Given the relationship between growth and revenue, business owners might choose to focus their fiscal efforts primarily on either generating revenue or growing the business. The decision to choose one over the other should be based on various internal and external factors.
Understanding Revenue-Focused and Growth-Focused Businesses
As you might have guessed, revenue-focused businesses are more concerned with earning money rather than with quick expansion. Revenue can include interest and royalties, but usually refers to funds received from the sale of goods and services. Small businesses with a revenue-based mindset tend to focus on creating a solid revenue model for long-term profitability before expanding their efforts.
On the other hand, a company that is growth-focused concentrates on expansion and experimentation at the expense of near-term profitability. In this way, the business is considered to be primarily concerned with market share first and cash second. Growth-focused businesses are likely to hire employees sooner, upgrade their operations and increase their marketing expenditures with the goal of expanding their customer bases. They concentrate on users now and monetization strategies down the line.
Focusing on Revenue vs. Growth
Pros of Pursuing Revenue
Revenue-based startups are often considered safer choices because they focus on creating a model for profitability. Not only does focusing on revenue help satisfy investors, but it also ensures a company isn’t growing too quickly. One of the dangers of rapid expansion is allowing quality to suffer in favor of quantity.
When businesses focus on growth, they often neglect to hire enough workers and train them appropriately. Additionally, startups that grow too fast can find themselves dealing with serious cash flow shortages that impact their ability to pay the bills.
Further, it’s important for businesses to realize that focusing on growth doesn’t necessarily mean that profits will follow. After all, your company can increase its customer base by lowering prices. However, if there is no path to profit, you are unlikely to see positive returns on your investment. Before expanding into additional markets, startups need to ensure they are actually making money on their sales, rather than spending a great deal for little profit.
Pros of Pursuing Growth
While investors often prefer a revenue-focused model, concentrating on growth is not without its advantages. Groupon, for example, is one company that initially saw huge returns as a result of an aggressive growth effort. Despite low initial revenue, the company invested heavily in climbing to the top of the daily deals market. The result was more than a billion dollars in revenue within three years. Startup founders with highly scalable business plans and good access to capital might want to consider following Groupon’s example and focusing on expansion.

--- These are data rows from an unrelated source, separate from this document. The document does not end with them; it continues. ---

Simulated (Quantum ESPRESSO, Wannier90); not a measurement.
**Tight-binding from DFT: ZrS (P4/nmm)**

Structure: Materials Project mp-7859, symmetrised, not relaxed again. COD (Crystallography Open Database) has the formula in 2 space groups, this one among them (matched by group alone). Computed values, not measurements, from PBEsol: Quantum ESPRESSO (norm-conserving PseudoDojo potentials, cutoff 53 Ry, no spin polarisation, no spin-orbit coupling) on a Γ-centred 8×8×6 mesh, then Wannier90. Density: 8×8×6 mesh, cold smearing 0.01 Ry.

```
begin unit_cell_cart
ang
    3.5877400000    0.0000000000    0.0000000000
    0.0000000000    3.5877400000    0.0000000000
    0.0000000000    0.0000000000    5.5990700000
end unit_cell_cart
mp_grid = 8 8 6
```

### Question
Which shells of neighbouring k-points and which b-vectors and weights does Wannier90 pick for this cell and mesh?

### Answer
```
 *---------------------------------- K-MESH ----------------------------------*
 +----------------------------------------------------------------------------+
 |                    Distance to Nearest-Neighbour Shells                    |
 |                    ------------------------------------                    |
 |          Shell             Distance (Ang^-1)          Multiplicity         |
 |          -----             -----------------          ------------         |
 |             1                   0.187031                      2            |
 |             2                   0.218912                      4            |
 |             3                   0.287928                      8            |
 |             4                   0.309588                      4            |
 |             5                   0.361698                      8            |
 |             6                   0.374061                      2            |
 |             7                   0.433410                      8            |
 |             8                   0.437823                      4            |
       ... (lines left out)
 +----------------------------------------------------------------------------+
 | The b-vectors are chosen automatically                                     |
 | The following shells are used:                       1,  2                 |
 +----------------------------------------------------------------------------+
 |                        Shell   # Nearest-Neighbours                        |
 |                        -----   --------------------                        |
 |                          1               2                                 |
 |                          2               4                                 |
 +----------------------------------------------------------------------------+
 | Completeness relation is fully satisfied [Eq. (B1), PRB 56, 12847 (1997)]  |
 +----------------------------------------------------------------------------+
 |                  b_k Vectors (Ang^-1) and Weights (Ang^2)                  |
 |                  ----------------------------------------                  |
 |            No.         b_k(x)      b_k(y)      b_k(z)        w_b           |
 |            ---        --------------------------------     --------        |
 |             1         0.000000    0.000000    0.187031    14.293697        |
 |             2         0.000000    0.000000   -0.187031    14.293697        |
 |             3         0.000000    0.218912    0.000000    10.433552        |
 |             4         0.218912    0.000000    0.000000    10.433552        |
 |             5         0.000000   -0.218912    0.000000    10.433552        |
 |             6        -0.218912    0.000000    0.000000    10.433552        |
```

Growth is also crucial for companies in highly competitive industries. If you don’t put money into expanding your audience, industry rivals will likely draw customers away from your business. Further, businesses in newer fields like social media often need to focus on experimenting with different revenue models before finding one that works.
If you’re focused only on immediate profits, you might make money in the short term while missing an opportunity for huge success down the line. Additionally, growth is often more important for B2C (business to consumer) than B2B (business to business) companies.
Choosing the Right Business Model for Your Startup
The best-case scenario for startups is to demonstrate solid revenue while growing their customer bases at the same time. But unless you’re one of the lucky very few, your limited resources will need to be put on one side or the other. Keep in mind what type of business you are trying to build, and don’t be afraid to ask for advice from seasoned entrepreneurs and advisors.